Pages

2009-07-10

Google security case study: Google Voice

Posted at http://fulldecent.blogspot.com/2009/07/best-number-on-google-voice.html we see a enumeration script run agains Google Voice. This method uses multiple requests to acquire all phone numbers available on the Google Voice service. Probably not an intended use of the system.

New product offerings are a black hole for exploits, everyone want to be the first one in before the hole gets so big it closes on itself. When making fixes to a large system like this, the rules are:

* Don't mess anything up or slow down the server
* Don't mess anything up or slow down the server
* Add features


The problem is, there is not adequate logging or analytics being performed on incoming requests to google.com. This isn't rocket science, we're talking about "someone just sent 10+ million web requests in a row... let's block them" types of no-brainers.

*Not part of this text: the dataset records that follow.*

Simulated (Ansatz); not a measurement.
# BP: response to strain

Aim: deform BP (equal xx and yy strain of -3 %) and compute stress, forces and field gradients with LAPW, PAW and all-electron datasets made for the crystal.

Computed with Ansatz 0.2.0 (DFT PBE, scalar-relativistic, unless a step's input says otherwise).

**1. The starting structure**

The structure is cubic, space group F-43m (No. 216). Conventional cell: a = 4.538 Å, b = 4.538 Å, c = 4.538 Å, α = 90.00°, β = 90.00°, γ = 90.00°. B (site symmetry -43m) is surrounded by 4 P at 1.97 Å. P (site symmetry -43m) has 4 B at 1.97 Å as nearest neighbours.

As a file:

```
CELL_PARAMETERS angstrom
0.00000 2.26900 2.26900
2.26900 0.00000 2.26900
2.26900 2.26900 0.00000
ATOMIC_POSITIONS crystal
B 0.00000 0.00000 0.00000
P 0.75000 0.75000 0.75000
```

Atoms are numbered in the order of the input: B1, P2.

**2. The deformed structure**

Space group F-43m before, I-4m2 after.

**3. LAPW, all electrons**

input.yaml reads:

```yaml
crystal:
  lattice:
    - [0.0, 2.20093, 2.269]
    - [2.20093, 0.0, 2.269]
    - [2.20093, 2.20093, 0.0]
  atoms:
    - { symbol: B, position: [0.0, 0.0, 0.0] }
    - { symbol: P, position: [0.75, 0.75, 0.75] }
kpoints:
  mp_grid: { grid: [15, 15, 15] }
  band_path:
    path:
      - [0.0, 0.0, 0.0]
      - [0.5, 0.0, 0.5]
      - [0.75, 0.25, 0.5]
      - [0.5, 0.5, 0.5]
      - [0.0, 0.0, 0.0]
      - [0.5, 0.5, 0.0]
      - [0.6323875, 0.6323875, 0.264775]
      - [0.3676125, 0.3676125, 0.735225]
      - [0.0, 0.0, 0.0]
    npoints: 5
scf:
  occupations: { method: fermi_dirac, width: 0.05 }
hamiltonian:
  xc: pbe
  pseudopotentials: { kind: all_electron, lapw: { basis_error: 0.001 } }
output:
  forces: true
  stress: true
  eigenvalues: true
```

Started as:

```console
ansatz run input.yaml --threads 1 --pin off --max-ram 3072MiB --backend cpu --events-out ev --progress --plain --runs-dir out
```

Maybe logging is expensive or maybe concurrency is an issue. Facebook's databases (last I checked) have a ratio of 10 reads to 1 write -- writes are concurrent, reads work off of slaves. If that's the case one solution is to vertically partition the system. Physically split the wire coming into the farm, use two web gateways. One gateway fans out to applications servers. One gateway fans out to analytics. Those functions are different, have different access needs, and databases can be set up to take advantage of that.